“We’re gonna get weird tonight!”
Singer Coleman Trapp of Coast Modern proclaimed such after performing the first track of the band’s 9:30 Club setlist: “Tiny Umbrella,” a beachy tongue-in-cheek tune about staying positive through loneliness. Considering that less than 20 minutes earlier, electro-pop opener Shaed had performed an acoustic cover of R. Kelly’s “Ignition,” the suggestion that things were “going to” get weird seemed inaccurate in the best of ways.
Trapp forecast weirdness four more times over the course of the performance, an enthusiastic obsession. Each promise was met with applause.
This pledge of weirdness isn’t new for Coast Modern. In a 2017 interview with Billboard at the release of Coast Modern’s self-titled debut album, Trapp explained how he and bandmate Luke Atlas wrote the early hit “Hollow Life” to demonstrate to their new record label just how weird they wanted the band to be. Their origin was equally unusual: Atlas and Trapp met while commissioned to write science raps for NASA, and had never intended to become a band. Yet, the duo’s success has enabled them to leave Newton’s laws behind.
“Hollow Life” reappears on Coast Modern amid tracks that include even stranger sounds, like a child barking like a dog. The track was a harbinger of a soon-to-be signature style: a surf-rock-inspired hip-hop, complete with marimba-sounding synthesizer, topped with a grungy vocal tone.
The concert included a mix of older and unreleased tracks, intermixed with interludes of ad-lib rap and a brief tribute to the district fanbase. Relative to Atlas’s recordings, Trapp’s live performance pulled the duo’s style a step further into the hip-hop genre, as he put on a raucous display backed by the instrumental power of bass guitarist Dylan Thomas and formidable drummer Steph Barker.

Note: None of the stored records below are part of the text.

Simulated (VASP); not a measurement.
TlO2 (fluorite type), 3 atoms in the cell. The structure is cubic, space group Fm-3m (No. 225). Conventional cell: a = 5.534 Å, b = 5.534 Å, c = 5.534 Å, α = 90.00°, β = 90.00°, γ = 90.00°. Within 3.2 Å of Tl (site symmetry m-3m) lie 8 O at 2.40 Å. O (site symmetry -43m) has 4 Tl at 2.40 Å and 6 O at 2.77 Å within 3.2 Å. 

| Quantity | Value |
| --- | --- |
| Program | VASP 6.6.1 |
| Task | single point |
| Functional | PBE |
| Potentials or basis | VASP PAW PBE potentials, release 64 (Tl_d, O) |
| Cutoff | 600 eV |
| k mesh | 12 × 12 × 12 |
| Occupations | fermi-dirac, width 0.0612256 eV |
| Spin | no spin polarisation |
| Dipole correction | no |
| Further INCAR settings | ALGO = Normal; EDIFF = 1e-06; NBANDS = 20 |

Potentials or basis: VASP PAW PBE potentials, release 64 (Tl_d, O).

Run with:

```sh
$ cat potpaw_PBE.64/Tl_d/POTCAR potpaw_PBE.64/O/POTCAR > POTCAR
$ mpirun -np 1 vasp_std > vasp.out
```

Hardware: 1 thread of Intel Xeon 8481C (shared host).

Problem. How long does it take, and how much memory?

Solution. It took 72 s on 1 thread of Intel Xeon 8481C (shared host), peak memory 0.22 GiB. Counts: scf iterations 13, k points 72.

Coast Modern kept to their unapologetic experimentalism—with their sound, with the art of performance, with the art of their weirdness. Trapp asked the audience to continue to sing until everyone was singing the same note—“Y’all B flat,” he announced—and improvised a song from the sound of the D.C. audience. Trapp played off the familiarity of the developing fan base, integrating famous lines into transitional banter to pull audience reactions.
They performed a cover of MGMT’s “Electric Feel,” slowing the vocals and playing a choppier instrumental with a sharper beat. The cover points to Coast Modern’s emerging place in the musical realm: a quirky distortion of electro-pop, a synthed-hip-hop meets stoner rock.
Trapp’s confidence had a bold presence on stage that integrated with smoke machines and mobile light displays to emphasize the laid-back chaos, accented with lava lamps and a lite-brite bearing the band name. Even so, notes of novice leaked through: just three weeks into an approximately 10-week tour, Trapp was losing his voice and sang with noticeable strain.
“You’ll have to start learning these songs,” he joked to Atlas.
Perhaps as a play off of his own strained voice, or as a response to the audience’s energy, Coast Modern closed the encore with a hard-rock, metal-esque cover of “Hollow Life,” a track familiar enough for the audience to engage with the entirely new sound.
Undoubtedly, Coast Modern is giving us something better than this hollow life, and yeah, they can run it up.